Here’s what you need to know about tax when getting married

Are you getting married soon or are recently married? Besides from planning your wedding, you should also consider the tax implications of marriage, says Daniel Baines, a legal advisor/tax consultant at PW Harvey & Co.

How you are taxed after you are married will depend on how you get married. “In South Africa you have two main options, getting married in community of property or getting married out of community of property. The default position is being married in community of property; in other words, if you did not deal with this issue prior to being married you will be married in community,” said Baines.

However, if you entered into an ante-nuptial contract prior to your marriage, you are then married out of community of property and different tax considerations will apply, he pointed out.

It is possible to change your martial regime after marriage; however, this involves a lengthy court application process.

Out of community of property

For individuals who are married out of community of property, all income that they receive is dealt with separately, said Baines. “If you let a fixed property that you own in your own name, the entire profit will be taxed in your hands. This also applies to all other types of income that you may receive.
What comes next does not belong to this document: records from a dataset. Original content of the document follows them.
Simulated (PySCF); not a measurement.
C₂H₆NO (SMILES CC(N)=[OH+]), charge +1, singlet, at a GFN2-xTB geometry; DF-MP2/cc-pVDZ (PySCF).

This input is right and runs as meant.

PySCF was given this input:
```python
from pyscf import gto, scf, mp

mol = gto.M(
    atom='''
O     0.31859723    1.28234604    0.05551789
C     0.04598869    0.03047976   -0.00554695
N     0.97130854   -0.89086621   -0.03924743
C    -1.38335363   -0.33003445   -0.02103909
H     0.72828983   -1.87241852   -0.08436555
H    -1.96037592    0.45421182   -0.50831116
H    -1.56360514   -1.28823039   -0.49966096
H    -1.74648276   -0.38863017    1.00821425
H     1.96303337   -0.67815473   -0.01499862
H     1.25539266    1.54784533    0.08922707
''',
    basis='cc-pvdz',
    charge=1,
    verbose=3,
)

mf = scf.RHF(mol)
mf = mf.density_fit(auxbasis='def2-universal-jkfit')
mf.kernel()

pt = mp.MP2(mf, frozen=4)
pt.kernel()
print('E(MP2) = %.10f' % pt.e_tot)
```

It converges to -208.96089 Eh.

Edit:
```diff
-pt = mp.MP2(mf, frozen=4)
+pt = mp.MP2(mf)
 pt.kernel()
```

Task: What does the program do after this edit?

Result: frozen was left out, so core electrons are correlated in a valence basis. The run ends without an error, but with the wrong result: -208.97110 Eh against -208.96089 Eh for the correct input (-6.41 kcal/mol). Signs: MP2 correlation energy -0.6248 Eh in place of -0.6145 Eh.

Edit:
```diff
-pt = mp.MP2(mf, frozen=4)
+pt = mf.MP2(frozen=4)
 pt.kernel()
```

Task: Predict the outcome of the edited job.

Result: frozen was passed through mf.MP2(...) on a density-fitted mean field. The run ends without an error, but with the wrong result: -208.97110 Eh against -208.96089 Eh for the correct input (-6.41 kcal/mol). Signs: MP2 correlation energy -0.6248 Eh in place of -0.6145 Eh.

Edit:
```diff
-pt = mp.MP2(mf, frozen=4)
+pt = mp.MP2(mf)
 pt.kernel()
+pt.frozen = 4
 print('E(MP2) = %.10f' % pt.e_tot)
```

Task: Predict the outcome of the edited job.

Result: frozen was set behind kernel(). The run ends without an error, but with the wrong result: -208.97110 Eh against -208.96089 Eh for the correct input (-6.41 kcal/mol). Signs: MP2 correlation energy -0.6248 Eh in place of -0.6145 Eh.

“When you file your yearly tax return you must mark on the return ‘Married out of community of property’. For the purposes of your annual tax return, nothing much will have changed since your marriage.”

In community of property

If you are married in community of property then the situation is different, Baines pointed out. He said that the following types of income must be included in the return for both spouse’s (you must include the full amount received by both spouses in each return and then SARS should automatically halve the income upon filing of your return):

1. Local interest income;
2. Foreign interest;
3. Foreign dividends;
4. Real Estate Investment Trust (REIT) income;
5. Capital gains; and
6. Rental income and expenses from the letting of fixed property.

“Before you submit your return just click the ‘Calculate’ button to ensure that SARS has halved the income. If you are married in community of property you must mark this on the second page of your tax return, otherwise SARS will not do the apportionment,” the tax expert said.

The following example illustrates the practical effect of this.

Example A – Married out of community of property

  • Rental Property income: R50,000
  • Less deductible expenses: R20,000
  • Profit on rental property: R30,000
  • Tax at 26% (as an example): R7,800

Example B – Married in community of property

  • Rental Property income: R50,000
  • Less deductible expenses: R20,000
  • Profit on rental property: R30,000
  • Profit split between spouses: R15,000 each
  • Tax at 26%: R3,900 each

Baines said that in this example, the profit will be split between the spouses and each will pay tax on their share of the profit accordingly.

“Please note that if one spouse donates or disposes of an asset to the other spouse and the other spouse receives income from this asset, certain implications may become applicable. SARS may deem the income to have been earned in the hands of the donating spouse if that donation or disposition had the sole or main purpose of reducing, postponing or avoiding a liability for tax.

“In this way it may seem like a good idea to move money to your spouse to maximize the interest exemptions available to each person, but doing so may result in SARS deeming the interest income to the person who has donated or disposed of the money.

“If an asset does not form part of the communal estate, such as if it was left to only one spouse in terms of a will, then different considerations will apply,” Baines said.